The push to make things "bigger, better, faster" is not only driving the planet to ruin - it's making us unhappy, according to a visiting expert on eco-towns.
Naresh Giangrande is on a world tour teaching people how to live slower, less wasteful lives, reducing their carbon footprint in the process.
He says people in towns like his home of Totnes, England, get more out of life than their counterparts in ordinary cities.
Mr Giangrande is part of Transition Towns - a network of towns and suburbs dedicated to preparing for climate change and the end of cheap oil.
At the heart of the model is a belief that even yawn-worthy chores can be fulfilling when they are done as a group. "In Totnes we have sock darning evenings and it's actually very fun to do it. Whereas if you do it on your own sitting in front of the telly it's not so fun," said Mr Giangrande.
Far from feeling hard done by, people in Transition Towns believe life is richer and more enjoyable when you grow more of your own food, use less fuel and find new ways to co-operate with neighbours.
Mr Giangrande - who helped start the first Transition Town in Totnes - said Auckland's Earthsong village in Waitakere was an excellent example of how New Zealanders could live more sustainably.
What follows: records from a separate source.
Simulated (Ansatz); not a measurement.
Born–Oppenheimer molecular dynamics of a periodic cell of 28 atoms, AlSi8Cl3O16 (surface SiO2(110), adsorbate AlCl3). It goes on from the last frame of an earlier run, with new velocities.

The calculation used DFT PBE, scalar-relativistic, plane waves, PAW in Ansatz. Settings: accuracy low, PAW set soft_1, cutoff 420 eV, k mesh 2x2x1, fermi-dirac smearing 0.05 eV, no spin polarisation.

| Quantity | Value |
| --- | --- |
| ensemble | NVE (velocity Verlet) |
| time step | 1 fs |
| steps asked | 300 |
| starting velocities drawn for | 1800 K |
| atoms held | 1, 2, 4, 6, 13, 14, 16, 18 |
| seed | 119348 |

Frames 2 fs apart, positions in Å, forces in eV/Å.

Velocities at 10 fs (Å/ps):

Earthsong's 32 families grow much of their own food on 1.6ha of land, and collect rainwater on their roofs which can be heated with solar panels.
Mr Giangrande said a 400sq m plot was enough to grow 80-90 per cent of a family of four's food in summer, and 50 per cent of their food in winter. "The average Kiwi probably has that much land," he said.
"You're not going to get your staples, your meat and your grains, but a lot of fruit and vegetables you can grow on a small piece of land."
Recent Transition Towns workshops sold out in Canada, with sessions in San Francisco creating a 100-person waiting list. New Zealand, where Mr Giangrande spoke last month, has dozens of fledgling Transitions Towns - including Grey Lynn, Kingsland, Torbay, Feilding and Whakatane.
Mr Giangrande attributes the rise in popularity to issues like peak oil - the point at which global oil production begins to decline - and climate change becoming mainstream.
"People get it much more quickly. Today [speaking to staff at Waitakere City Council] I hardly spent any time talking about peak oil or climate change. People have heard that now."
His two-day sessions, which he runs with fellow trainer Sophy Banks, pull together expert advice in areas such as growing food and finding sustainable transport to help people who want to start a Transition Town.
Mr Giangrande said that aside from the teamwork factor, spending more time working outside growing food was good for the spirit. "All the evidence around the industrial world is once people reach a certain level of affluence, anything extra doesn't change anything ... we're getting negative happiness growth for every increase in GDP," he said.
"By responding [to environmental challenges] in a positive way, we believe we can create something that's better than what we have."